Friday, 31 January 2014

What can we learn from the winning Retailers this Christmas?

It’s a year since HMV, Blockbuster and Jessops entered administration. This January started with a high level departure at Debenhams and the news that sales are down at the biggest UK‘s food and clothing retailers (Tesco and Marks & Spencer) are struggling to stay in touch with the modern British shopper (Daily Telegraph 6th January 2014). If you’re also thinking that Christmas didn’t go as well as you’d hoped, then we’d like to help you on the way to a successful 2014.

If there’s one big theme, it’s that the Customer Journey is more important than ever
Mobile internet and the 'always on' consumer mean the way shoppers think about and act on their purchasing decisions has changed dramatically. Shopping is anywhere and everywhere. The Customer Journey is no longer linear. It’s now more like a game of snakes and ladders. Now we can buy in a shop, via an app or even a games console. The dynamics of the customer journey are increasingly multifaceted and translating a brand into a compelling consumer experience requires an increasingly diverse skill set. Getting the balance right between on and offline is critical. So here are six ideas to inspire you this New Year.

1.     Deliver a harmonious Clicks and Bricks experience
Shoppers no longer see physical, technological and geographical boundaries. Good online experiences are carried forward as expectations of seamless service from High Street retailers. John Lewis has responded to the challenge of closing the on/offline loop, benefiting from significant sales growth driven by their Click & Collect service. Their new 2-year guarantee on all electrical & home technology products closes the circle and allows them to leverage their offline logistical infrastructure to benefit their online sales.

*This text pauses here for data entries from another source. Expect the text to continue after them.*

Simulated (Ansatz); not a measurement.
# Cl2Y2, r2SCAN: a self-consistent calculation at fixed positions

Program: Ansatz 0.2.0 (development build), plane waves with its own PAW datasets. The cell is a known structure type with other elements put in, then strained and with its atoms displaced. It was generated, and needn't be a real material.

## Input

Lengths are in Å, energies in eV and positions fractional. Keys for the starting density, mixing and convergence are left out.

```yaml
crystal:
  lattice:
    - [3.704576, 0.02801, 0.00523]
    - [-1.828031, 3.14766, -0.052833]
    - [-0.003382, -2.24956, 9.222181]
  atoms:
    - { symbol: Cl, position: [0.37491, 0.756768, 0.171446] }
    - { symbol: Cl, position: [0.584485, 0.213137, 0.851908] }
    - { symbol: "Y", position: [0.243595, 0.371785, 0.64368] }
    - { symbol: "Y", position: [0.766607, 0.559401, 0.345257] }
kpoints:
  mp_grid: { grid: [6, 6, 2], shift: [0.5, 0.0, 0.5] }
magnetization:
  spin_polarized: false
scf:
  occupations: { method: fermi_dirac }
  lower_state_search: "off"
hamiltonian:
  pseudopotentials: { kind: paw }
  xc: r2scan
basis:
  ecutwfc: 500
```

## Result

2.     It’s time to embrace Mobile
Mobile is increasingly finding its role at point of sale and, as a result, has blurred the lines between on and offline. Amazon are wise to this and also the fact that the vast majority of sales still take place in a physical store, so their app now includes a barcode scanner for quick price comparison. However, Mobile needn’t be a threat and can be used to bring customers into store and enhance their shopping experience. Pizza Express, for example, allow customers to pay for their meal via PayPal, rather than have to wait for a busy waiter. French retailer Carrefour recently introduced a mobile app designed to enhance the in-store experience for the Chinese market. The app uses location sensing technology, a social shopping list and an ad system that enables retailers to engage with their customers. Customers can even use the app to navigate to the product they want while in store.

3.     The same customer is worth more offline
We all know how important impulse buying is in-store. The reality is that 40% of consumers report making impulse buys while shopping in-store compared with 25% online. One of our clients has found that customers will happily spend more on a higher spec electrical appliance if they can see a physical demonstration and fully understand the difference in features. Price credibility online drives customers to store offline. In addition, John Lewis have found that customers who combine online and in-store shopping spend 4x more than those who use only one channel. So monitor competitor pricing and partner with comparison sites, if appropriate, but also use promotions to drive customers into store. To this end, B&Q’s Club app offers exclusive in-store discounts on various products, rather than rewarding purchases with loyalty points.

4.     Consider the daily conversation, as well as the big campaign
The reliance of many retailers on Christmas has lead to an obsession with share of voice at the most cluttered and expensive times of the year. But many brands overlook the opportunity to tap into topical events to achieve a more cost-effective and memorable outcome for your audience. For example, Marmite’s tactical press campaign after the death of Margaret Thatcher and Nando’s 5 minutes extra ‘Fergie time’ following the announcement of Sir Alex Ferguson’s retirement. Be topical, as well as seasonal. Consider messaging across Owned, Earned and Paid channels.

5.     Act in Real-time
“The internet requires every brand, business and individual to become a publisher” (Rachel Tipograph, Gap’s Director of Global Digital and Social Media). Today’s increasingly demanding consumer means that retailers need to be responsive in real-time and behave in a way that is relevant to customers at every point in their journey. This is easy in-store where you can see who requires assistance. Online it means serving the content customers need as they need it. Reacting to the weather enabled Bravissimo to increase swimwear sales by 600%. Create a sense of urgency in the face of limited stock with ‘only 3 left in your size’ type messaging and understand when and where ‘customer chat’ support might be needed.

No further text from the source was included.